This blog originally appeared on The Serendipitous Soul, home to SheHive's Mindfulness Coach, Jennifer Raybaud.
Yesterday on Facebook I posted a quote and referred to another, the one I made reference to was by the famous American spiritual teacher, Marianne Williamson and it goes like this "Our deepest fear is that we are powerful beyond measure. It is our light, not our darkness, that most frightens us. Your playing small does not serve the world. There is nothing enlightened about shrinking so that other people won't feel insecure around you."
This morning as I was lying in bed, I began thinking about when I've "played small" and a couple distinct times came to mind. I'm going to share one of those times because I think that as women (and of course this is the only perspective I'm privy to) we hold each other back WAY too often for some seriously petty reasons.

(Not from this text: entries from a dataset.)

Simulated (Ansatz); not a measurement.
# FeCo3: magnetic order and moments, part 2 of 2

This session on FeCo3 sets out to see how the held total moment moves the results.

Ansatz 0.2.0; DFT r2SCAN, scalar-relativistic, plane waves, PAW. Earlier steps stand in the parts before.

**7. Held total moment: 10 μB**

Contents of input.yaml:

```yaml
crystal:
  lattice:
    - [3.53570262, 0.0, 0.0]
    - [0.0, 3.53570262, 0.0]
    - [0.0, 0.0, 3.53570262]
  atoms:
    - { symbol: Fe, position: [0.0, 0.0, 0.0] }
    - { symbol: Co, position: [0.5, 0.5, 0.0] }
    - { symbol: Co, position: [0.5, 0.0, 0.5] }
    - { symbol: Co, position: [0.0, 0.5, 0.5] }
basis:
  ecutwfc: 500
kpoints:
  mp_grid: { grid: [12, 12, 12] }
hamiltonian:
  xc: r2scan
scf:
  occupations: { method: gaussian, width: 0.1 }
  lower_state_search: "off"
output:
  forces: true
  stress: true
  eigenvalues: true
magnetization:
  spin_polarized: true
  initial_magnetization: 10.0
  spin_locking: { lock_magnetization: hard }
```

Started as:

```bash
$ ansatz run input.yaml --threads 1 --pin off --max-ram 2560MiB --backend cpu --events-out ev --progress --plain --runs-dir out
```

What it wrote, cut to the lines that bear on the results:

Earlier this year I was giving a presentation as part of a group. Several of us took turns sharing ideas and I can recall as if it were yesterday standing there, sharing and suddenly feeling uncomfortable, feeling judgment like I had never experienced before, the voice in my head, my darling inner critic, felt my dis-ease and since it's his job (yeah, he's a he to me) to keep me safe, he decided to "warn me" to "tone it down." "Don't be so energetic Raybaud, don't articulate those facts so much, don't use that word..." he was pretty thorough in about a moment's time. Incredible how much "he" can mess with me with less than a second or two ticking past.
Then the other "voice in my head", what I like to call "my higher-self" jumped in immediately, putting my critic in place. She said "No way! You don't play small for anyone, anymore." Just be yourself, it's not your problem." And away I went, continuing on with my presentation.
Now just so you don't think I was being egotistical, which by the way I didn't feel "puffed up" by this incident at all, in fact, I felt dismayed that fellow professionals would give me that vibe and that I almost "shrunk" to meet it but weeks after this had happened a woman who was in the same room ran into me. She brought up that day, brought up my presentation and brought up the fact that the feeling of judgment against me was palpable. It was so "there", that she felt it too. Yea, I knew it. Score one for the gut.
But you know what? I get it, I'm easy to judge in that space. I have been standing in front of people presenting almost my entire adult life. I have been teaching folks for years and I write and present my own materials several times a week so public speaking, which I know is a real bugger for most, isn't for me. So right there, I'm in a unique position.
I also have an interesting vocabulary, it's a culmination of the millions of books I've read in my life with a heaping helping of random trivia and I would be remiss not to cite the influence classic film and my affinity for "all things vintage", has had on it. Especially things from the 1920's - 1940's, I jokingly say that I speak in "Granny-isims" because I find myself using words from long ago at times. I adore words and those that know me, know this ALL too well.
I get it, I'm an easy target at times, but here's my issue. What the heck is wrong with us as women in making the choice not to celebrate one of us "rising" in any way, in any form, and at any occasion? It's not like the person doing well takes a piece of us away, I mean unless you feel that way and I would throw down the challenge that that says more about you than it does the object of your disdain.
We have to get real to get right and it begins with our objectively shining the "spotlight of awareness" on ourselves at times instead of blaming others while firmly entrenched in the role of victim.
It's time to stop playing small as individuals and consider "signing-up" to be a part of the team of women looking to aim higher. To cheer our collective body on. To want all of us to think and behave out of our highest selves at any given moment, and to utilize every drop of the divine gifts we've been given.
I'm done playing small. I mean it. 'Til the day I die. If you can't like, respect or love me the way I am, then Darlin', I don't need you in my life.
Proud member of the "Aim High - Watching Women Fly Club!"
Membership is free and by golly, we want you!